Today we have a new set of AI inference benchmark results in the form of MLPerf Inference V2.0. This iteration of the predominantly NVIDIA-led benchmark solution featured a lot of what we have seen from previous generations. The majority of data center results were NVIDIA GPUs, however, NVIDIA went the further step to use its Triton platform to submit results for competitive silicon from companies like Intel and AWS. The other big player is Qualcomm in this space, but they had a strange release cycle. Finally, we did see a handful of different results.
MLPerf Inference V2.0 Results Discussion
The overwhelming majority of results for MLPerf were systems based on NVIDIA GPUs. MLPerf is claiming many submitters, but realistically, most of the diversity in the benchmarks are now OEMs supported by NVIDIA using NVIDIA GPUs and submitting results. There are normally not huge differences in how NVIDIA GPUs perform in OEM systems with similar power and cooling, and that is exactly the point of NVIDIA’s software work. NVIDIA’s software goal is to ensure its GPUs perform optimally independent of the host system.
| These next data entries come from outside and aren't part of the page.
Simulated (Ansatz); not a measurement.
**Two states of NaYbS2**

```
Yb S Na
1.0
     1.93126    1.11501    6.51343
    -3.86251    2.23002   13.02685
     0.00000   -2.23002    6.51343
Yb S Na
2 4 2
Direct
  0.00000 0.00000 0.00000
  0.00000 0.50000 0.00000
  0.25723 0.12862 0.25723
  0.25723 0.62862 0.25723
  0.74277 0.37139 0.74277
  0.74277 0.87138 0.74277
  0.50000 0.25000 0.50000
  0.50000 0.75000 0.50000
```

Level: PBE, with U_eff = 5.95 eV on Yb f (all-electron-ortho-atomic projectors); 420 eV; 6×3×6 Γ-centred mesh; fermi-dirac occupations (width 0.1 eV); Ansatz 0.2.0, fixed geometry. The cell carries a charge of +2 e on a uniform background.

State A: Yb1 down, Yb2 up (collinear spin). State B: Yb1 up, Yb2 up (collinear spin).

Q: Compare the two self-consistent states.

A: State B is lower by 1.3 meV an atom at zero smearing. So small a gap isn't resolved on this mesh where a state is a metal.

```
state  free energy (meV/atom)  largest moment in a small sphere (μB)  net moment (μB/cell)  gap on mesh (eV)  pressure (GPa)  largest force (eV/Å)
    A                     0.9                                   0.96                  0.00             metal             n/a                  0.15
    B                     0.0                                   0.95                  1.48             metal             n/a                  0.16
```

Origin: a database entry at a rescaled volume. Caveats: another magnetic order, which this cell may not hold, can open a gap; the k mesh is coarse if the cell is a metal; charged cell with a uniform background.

Qualcomm had a fairly significant number of results with the Cloud AI 100 cards and we were impressed with the number of submissions with five submissions for the data center closed and the closed power using Qualcomm chips. There were nine for the edge side. There were some oddities such as a Gigabyte server that appears to be submitted by Qualcomm and Krai and it was not immediately clear why there was a Krai submission as well. Qualcomm’s submissions usually focused on three of seven benchmarks while NVIDIA’s submissions tended to be all seven when testing its own hardware. Qualcomm for its part canceled its press briefing ahead of the results, so we are unsure how to read into that.
Some of the really interesting accelerators/ submissions included.
- AWS Inferentia was submitted by NVIDIA using the NVIDIA Triton platform
- Intel Cooper Lake and Ice Lake had submissions by NVIDIA using the NVIDIA Triton platform
- The Alibaba Yitian 710 made an appearance in the Alibaba Cloud Server Sinian Platform (Panjiu-M)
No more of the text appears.